The central issue posed by the election is this: The rearrangement of seats in Congress, from the standpoint of the interests of the working class, is largely irrelevant. No positive change is possible outside of the independent intervention of the working class.
One thing is certain: the decisions that affect the lives of millions in America and billions around the world will remain in the hands of a parasitic financial oligarchy. This modern-day aristocracy of multimillionaires and billionaires, personified in the repulsive figure of Trump, will pursue its selfish and criminal interests ruthlessly, regardless of tactical shifts and changes in the personnel of its bribed politicians. The class axis, strategic orientation and interests served remain the same.
A major factor driving the Democrats ever more desperately into the arms of Trump and the Republicans is the initial expression of a new upsurge of the class struggle. This year has seen a threefold increase in the number of major strikes in the US, including statewide strikes by teachers, strikes by hotel workers, walkouts by college instructors and contract rejections by hundreds of thousands of workers at United Parcel Service. This is part of an international growth of strikes and working-class protests.
The growth of the class struggle is an objective and inevitable process, driven by the staggering levels of social inequality. These social struggles will intensify.
The Democratic Party has nothing to offer the working class. It is one of two major right-wing parties of American capitalism. Its base, beyond Wall Street and the military/intelligence apparatus, is the wealthy upper-middle-class layers obsessed with racial and gender politics, which are seen as a means of carving out a bigger share of the wealth of the top 10 percent.
The Democrats give Trump and his neo-fascist allies free rein to seek to channel the anger of impoverished sections of the working class in the direction of nationalism and anti-immigrant chauvinism.
The only progressive alternative is the development of the class struggle and its conscious mobilization in opposition to the entire political establishment and the capitalist system it upholds.
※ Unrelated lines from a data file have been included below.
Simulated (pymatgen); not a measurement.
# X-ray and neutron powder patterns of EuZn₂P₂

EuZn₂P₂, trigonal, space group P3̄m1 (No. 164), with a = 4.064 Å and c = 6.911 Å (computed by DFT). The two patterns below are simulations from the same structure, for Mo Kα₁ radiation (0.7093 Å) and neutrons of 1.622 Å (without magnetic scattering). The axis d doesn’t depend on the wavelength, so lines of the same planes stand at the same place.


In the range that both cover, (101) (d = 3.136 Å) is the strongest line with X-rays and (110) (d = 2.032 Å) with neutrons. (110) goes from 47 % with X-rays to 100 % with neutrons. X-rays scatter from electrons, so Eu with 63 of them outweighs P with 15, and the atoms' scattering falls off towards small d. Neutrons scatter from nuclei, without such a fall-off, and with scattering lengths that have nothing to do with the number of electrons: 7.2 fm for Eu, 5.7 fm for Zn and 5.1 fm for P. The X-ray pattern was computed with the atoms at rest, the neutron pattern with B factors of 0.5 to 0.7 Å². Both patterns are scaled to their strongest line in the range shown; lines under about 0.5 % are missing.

The broad mass of workers and youth are shifting to the left and increasingly looking for a socialist solution to the crisis. What they lack, however, is a clear understanding of the history of the class struggle and a political program that articulates the independent historic interests of the working class. This program must be brought into the working class by the revolutionary party—the Socialist Equality Party.
The answer to the dead end of the capitalist two-party system and the immense dangers of war and dictatorship is the building of the SEP to lead the coming mass struggles. The time to join and build this party is today.